The Warren Commission Report (Library of Essential Reading Series)by Warren Commission Staff
At its fortieth anniversary John F. Kennedy's assassination remains the center of controversy. The United States' youngest-elected president became the country's youngest president to die when at forty-six years old he was shot in front of a crowd of onlookers while driving through Dallas. It was a loss of innocence for America. Idealistic and charismatic, the country's first Roman Catholic president embodied the spirit of America.
Just one week after the assassination, conspiracy theories were already brewing. President Lyndon B. Johnson established the Warren Commission on November 29, 1963, to determine how and why the tragedy occurred. The Report of the President's Commission on the Assassination of President John F. Kennedy was issued on September 24, 1964, and answered such pressing questions as:
- Was Lee Harvey Oswald acting on orders from the Soviet government?
- How did Lee Harvey Oswald get past the Secret Service Agents who were guarding the President?
- Did the doctors who operated on President Kennedy fail to save his life?
- Was Oswald's assassin, Jack Ruby, actually a co-conspirator?
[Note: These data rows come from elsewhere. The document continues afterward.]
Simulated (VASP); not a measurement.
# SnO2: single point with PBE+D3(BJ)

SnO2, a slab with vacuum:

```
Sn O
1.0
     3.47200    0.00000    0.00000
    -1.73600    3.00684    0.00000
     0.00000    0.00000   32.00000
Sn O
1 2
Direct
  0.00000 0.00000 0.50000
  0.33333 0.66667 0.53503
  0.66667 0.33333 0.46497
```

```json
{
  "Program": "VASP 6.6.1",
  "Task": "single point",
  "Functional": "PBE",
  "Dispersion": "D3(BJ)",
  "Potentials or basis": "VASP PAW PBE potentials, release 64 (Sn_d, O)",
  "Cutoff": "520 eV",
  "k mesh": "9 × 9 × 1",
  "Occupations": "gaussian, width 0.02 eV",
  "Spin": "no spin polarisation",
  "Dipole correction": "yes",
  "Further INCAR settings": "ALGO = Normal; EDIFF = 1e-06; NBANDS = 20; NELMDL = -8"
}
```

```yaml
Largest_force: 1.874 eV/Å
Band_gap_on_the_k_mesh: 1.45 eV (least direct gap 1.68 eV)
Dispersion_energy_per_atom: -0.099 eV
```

Although the Commission found that Lee Harvey Oswald was acting on his own, there have been many opposing views put forward about the true facts of the assassination. However, none of the subsequent research and analysis in the past forty years has conclusively rebutted the findings of the Warren Commission.
Today, the Warren Commission Report remains an important political document. Complete with forensic data and photographs, the government's detailed analysis provides a point of reference for historians and conspiracy theorists alike, who, over the years, have come to know this assassination as just one of the many untimely deaths in the Kennedy family, America's royal family.